Athanasian Creed

The Christmas octave clarified, and reverence loses out again, starring your favourite whatever-he-is - Sunday 30th of December 2018 to Saturday 5th of January 2019

As part of my vow to try and be more timely in my weekly reviews - and to have proper weekly reviews - I thought I would release one in record time. I hope, as usual, to be brief, but given that I've been hoping for an end to the Bergoglian plague for over 5 years now with no end in sight, be prepared to learn that my hopes do seem to often end in disappointment! Anyway, here goes...

The year starts with what used to be called "The Feast of the Circumcision", but which was renamed to "The Solemnity of Mary" in the Novus Ordo deforms, on the 1st of January. Fr. John Hunwicke has often written about how this is a return to ancient tradition and not a proper novelty, strictly speaking. I have been willing to accept this notion, even though I have had my doubts, given how all the readings of the Mass have to do with the Circumcision and do not even mention the Blessed Virgin Mary. That is even without going into the question of whether reverting to ancient practice would not fall into the heresy of antiquarianism, given there was no particular need for it.

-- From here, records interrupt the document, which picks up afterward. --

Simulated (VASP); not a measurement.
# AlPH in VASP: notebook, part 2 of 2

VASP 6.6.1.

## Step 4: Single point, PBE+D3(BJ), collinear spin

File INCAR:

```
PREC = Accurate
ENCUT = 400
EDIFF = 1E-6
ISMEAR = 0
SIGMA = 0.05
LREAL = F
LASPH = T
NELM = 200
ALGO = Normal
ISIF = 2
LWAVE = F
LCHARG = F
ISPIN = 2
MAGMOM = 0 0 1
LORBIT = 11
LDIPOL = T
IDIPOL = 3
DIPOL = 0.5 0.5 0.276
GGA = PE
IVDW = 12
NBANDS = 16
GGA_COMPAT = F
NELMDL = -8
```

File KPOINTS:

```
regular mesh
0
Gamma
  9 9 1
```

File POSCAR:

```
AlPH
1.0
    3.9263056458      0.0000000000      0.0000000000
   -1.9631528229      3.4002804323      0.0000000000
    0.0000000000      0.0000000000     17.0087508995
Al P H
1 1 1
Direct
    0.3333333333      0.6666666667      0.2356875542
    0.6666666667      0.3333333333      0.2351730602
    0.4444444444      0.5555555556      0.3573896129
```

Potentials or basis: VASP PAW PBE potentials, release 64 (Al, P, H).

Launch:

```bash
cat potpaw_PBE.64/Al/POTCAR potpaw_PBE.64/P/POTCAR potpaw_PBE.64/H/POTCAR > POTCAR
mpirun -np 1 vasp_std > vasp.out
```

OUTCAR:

Well, I need not have worried much because Gregory DiPippo over at the beautiful blog Novus Motus Liturgicus had my back covered. He explained in The Ancient Character of the Feast of the Circumcision first of all how stunning it is that historians who ought to know better manage to get this issue wrong despite all evidence to the contrary. He also explained why the confusion came about, and why the feast is not called "The Feast of the Circumcision" until much later: It seems as though in the early Church there were 2 celebrations which fell on that day - none of which were particularly Marian -, these being the Circumcision and the Presentation.

Here are my first reflections of his piece, as commented on that day:

I am indebted to Gregory DiPippo over at Novus Motus Liturgicus for clearing up a few points of irritation I have had with the whole notion of the Octave of Christmas. It has become fashionable to say that it only acquired the name of circumcision later and that traditionally it was dedicated to the Blessed Virgin Mary. This would seem to vindicate at least in part NOChurch practice.

He manages to slay that notion entirely by showing that the most ancient sacramentaries all have reference to the Circumcision and that possibly the only reason it was not called the Feast of the Circumcision is because it might have been united with the Feast of the Presentation of Christ in the Temple.

Given what  I know - however inadequate - about the Tridentine Reform, it would have been odd to see them innovating on titles. The explanation given in his piece titled  The Ancient Character of the Feast of the Circumcision does much to bring clarity to this whole issue.

He then followed his initial article with another one titled The Marian Character of the Feast of the Circumcision. That is also well-worth reading.

It often gives me pause to disagree with the good Fr. Hunwicke, but Gregory DiPippo is a very meticulous scholar, and he provides very strong evidence for his assertions - which Fr. Hunwicke does not even attempt to do - so I have no hesitation in following Gregory DiPippo's line on this. Ultimately, whether or not there may have been observance of some Marian feast on this day, the theological significance of Christ's Circumcision is much more necessary to commemorate on that day, especially given that it cannot escape anyone that all of Christmastide is a celebration of the divine motherhood of the Blessed Virgin Mary, and we detract nothing from it by not celerbating it on the octave day of Christmas, the day on which Jesus Christ was circumcised.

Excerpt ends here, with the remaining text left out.